GLOBAL - Leverage is likely to become less important to property investors given the financial turmoil, according to Ian Gleeson, chief investment officer of global multi-manager investment at CB Richard Ellis Investors.

Speaking at the annual IPD/ IPF Property Investment Conference 2008 last week, Gleeson insisted leverage may "hold the key to what happens next", as its effects are just beginning to be seen, as the majority of highly-geared developments have over the past 12 months delivered approximately 40% in negative returns.

"It is this erosion of value and potential wide-scale loss of equity which is causing investors to ask lots of tough questions of valuers," said Gleeson.

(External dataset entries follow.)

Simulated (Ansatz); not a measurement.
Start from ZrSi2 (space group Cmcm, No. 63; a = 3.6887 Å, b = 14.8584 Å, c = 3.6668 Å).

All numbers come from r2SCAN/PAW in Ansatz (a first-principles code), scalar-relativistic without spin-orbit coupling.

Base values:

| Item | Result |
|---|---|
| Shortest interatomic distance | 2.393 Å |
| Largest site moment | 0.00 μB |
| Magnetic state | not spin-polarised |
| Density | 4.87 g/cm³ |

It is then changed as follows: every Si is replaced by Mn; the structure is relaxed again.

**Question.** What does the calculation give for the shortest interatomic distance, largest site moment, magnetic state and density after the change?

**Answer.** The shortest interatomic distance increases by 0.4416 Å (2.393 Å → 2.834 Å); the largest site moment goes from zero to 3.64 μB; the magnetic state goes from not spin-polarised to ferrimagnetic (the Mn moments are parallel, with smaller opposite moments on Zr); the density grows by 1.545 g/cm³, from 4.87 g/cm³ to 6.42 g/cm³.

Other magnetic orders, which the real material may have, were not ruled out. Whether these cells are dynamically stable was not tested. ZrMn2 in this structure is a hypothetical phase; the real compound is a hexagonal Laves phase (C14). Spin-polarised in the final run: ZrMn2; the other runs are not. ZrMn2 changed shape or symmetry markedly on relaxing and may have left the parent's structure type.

"For a combination of reasons, we would expect the ownership of property in the near term to be less reliant on leverage because it is difficult to access, is less palatable, and because the market will reprice to such an extent that there will be less need to use it to enhance returns," he added.

The three main concerns for real estate, according to Gleeson, are the need for recapitalisation, stability of management platforms and a suspension of valuations, which might help deal with the turbulent market.

Moreover, the derivatives market is predicted to fall a further 25% in the UK.

This pressure is likely to continue as the greatest concerns for the capital market are currency movements, possible liquidity issues, refinancing capacities and counter-party risks, noted Gleeson.

"As investors look forward, we'll see a much greater emphasis on corporate governance. Capital is less abundant and investors are going to be much more discerning in how they will use it," he said.

Despite problems with leverage, Gleeson believes investors will continue to see property as an attractive asset and will hold onto the concept of specialisation, geographic diversification and incorporating multiple styles of investment into their portfolios.